The restoration of my Dragon's Lair machine was quite extensive. I originally obtained the cabinet via eBay. For some reason someone had converted Dragon's lair into a, "Bottom of the Ninth". I started my restoration by collecting all of the necessary parts: power supply, volume control, main PCB, laser disc, and artwork.

I spent quite a bit of time restoring the control panel as the conversion to "Bottom of the Ninth" required drilling numerous additional holes. Once I had filled the holes, I applied a reproduction control panel overlay.

I obtained several laser discs, most of which have some degree of, "laser rot". Fortunately, most of them play all of the way through. I also purchased one of the Limited Edition reproduction discs containing additional footage. For the player, I went with a Sony LDP-1450 which is driven by a Hi-Tech Laser Disc Conversion Kit.

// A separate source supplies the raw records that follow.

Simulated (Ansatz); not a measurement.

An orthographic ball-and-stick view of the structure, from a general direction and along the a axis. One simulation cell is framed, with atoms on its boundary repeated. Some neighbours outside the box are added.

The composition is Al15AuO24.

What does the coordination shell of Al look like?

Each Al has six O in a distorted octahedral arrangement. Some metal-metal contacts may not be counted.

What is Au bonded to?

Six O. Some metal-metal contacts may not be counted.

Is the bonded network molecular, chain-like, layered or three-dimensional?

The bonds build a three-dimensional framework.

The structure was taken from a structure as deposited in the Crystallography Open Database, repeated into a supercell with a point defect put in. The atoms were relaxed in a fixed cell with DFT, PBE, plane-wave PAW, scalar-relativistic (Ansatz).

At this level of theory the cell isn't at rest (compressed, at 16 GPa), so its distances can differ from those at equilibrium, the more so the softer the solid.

As far as cabinet work goes, during the conversion they decided to chop the marquee (a common occurrence with these cabinets). Thus, I had to rebuild the marquee portion of the cabinet, purchase rails and obtain a marquee (with original artwork).

One interesting note is that whoever did the conversion to, "Bottom of the Ninth" decided to apply its side art directly on top of the original Dragon's Lair art. So, I spent time (painfully) removing it with a hot air gun. Thus, I didn't apply the side art I purchased, as the art on the cabinet is original.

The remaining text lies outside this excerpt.